So, in Wise Blood, we have Flannery O'Connor presenting Hazel Motes as homeless (he has just found his home in Eastrod, Tennessee abandoned), injured, (he is a war veteran with shrapnel in his body), and a suicide (he thinks of jumping off the train).  These indirect characteristics parallel his spiritual plight as well.  In short, O'Connor presents Hazel Motes as a grotesque (like Frankenstein's Monster).

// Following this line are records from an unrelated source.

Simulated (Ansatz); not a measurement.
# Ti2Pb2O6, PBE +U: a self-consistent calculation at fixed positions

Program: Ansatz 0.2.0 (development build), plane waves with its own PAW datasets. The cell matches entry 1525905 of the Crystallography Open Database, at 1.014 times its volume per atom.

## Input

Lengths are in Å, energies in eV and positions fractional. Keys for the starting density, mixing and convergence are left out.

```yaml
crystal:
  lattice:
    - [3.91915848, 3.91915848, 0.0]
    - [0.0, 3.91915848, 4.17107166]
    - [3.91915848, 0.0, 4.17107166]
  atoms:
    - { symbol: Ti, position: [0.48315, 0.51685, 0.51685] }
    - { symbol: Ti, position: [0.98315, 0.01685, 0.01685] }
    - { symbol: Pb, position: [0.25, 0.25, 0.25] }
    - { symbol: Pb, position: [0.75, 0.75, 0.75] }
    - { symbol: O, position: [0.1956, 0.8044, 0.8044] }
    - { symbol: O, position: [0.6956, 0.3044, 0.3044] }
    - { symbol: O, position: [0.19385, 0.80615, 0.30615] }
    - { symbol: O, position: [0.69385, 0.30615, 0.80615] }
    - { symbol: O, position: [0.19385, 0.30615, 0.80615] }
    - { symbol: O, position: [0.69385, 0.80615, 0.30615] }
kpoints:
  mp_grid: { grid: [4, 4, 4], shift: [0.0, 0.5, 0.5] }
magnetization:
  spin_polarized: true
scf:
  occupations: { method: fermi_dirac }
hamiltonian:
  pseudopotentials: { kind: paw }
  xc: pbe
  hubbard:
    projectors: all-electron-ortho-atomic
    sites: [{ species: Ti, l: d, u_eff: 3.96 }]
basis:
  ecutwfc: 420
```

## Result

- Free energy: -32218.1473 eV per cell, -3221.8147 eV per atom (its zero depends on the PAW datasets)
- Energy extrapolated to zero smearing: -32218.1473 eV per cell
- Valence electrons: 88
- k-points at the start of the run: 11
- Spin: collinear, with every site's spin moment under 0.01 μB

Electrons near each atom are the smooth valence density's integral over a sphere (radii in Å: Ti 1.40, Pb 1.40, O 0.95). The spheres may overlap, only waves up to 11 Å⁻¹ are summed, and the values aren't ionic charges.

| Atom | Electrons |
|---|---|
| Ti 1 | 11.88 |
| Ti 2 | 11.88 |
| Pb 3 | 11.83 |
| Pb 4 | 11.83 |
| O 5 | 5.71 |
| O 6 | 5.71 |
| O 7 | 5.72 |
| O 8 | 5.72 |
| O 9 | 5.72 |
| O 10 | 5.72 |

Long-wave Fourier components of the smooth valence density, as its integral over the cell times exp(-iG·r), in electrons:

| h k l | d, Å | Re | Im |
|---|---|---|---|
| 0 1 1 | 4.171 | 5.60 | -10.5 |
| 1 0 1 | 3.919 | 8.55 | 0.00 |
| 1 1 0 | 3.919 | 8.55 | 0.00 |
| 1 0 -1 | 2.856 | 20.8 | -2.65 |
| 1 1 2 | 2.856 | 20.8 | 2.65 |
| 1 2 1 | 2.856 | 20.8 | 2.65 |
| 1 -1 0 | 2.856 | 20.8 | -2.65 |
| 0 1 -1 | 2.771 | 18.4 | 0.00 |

From the start, O'Connor presents Haze as a man of action, "I'm going to do some things I never have done before."  And, as his name suggests, she presents Hazel (or Haze) as spiritually blind.  Haze constantly mistakes people: the porter on the train, Asa Hawks for a blind preacher, Sabbath Lily Hawks as the Madonna.  The first chapter, origianally titled "The Train," is filled with Hazel's images of death.  Hazel's fear of death comes in a series of flashback dreams while he is confined to his coffin-like berth on the train.  He sees the burials of his family but refuses to let the coffin lids be shut.  Before reaching Taulkingham, his train ride serves as a framing of Hazel's religious confusion.

Later in Taulkingham, O'Connor uses Hazel actions of "fishin' for souls" and the old Essex flivver as a traveling pulpit (Hazel's Church of Christ Without Christ) on wheels to characterize his role as an anti-christ (like the Biblical Saul who persecuted Christians before he was blinded to become the Apostle Paul).  Since Haze "ain't got no place to be," he sleeps in the car on nights he is too ashamed to shack up with Leora Watts.  Haunted by his grandfather's sexually coveting the woman in the Melsy Carnival coffin, Hazel has nightmares in which he, sleeping in the back of the Essex, is looked upon by the townsfolk, like voyeurs at a sideshow exhibit. These dreams again indirectly characterize Hazel's spiritual confusion and fear.

Through indirect characterization, O'Connor foreshadows Hazel's eventual literal blindness at the end.  Like Oedipus, Hazel was warned of his fate, and yet he refused to see Asa Hawks as a charlatan, Enoch Emory as a fool, Lilly Sabbath as a temptress, his Essex flivver as a junker, himself as redeemed but lost, and, most importantly, the Ape-Christ stalking his soul.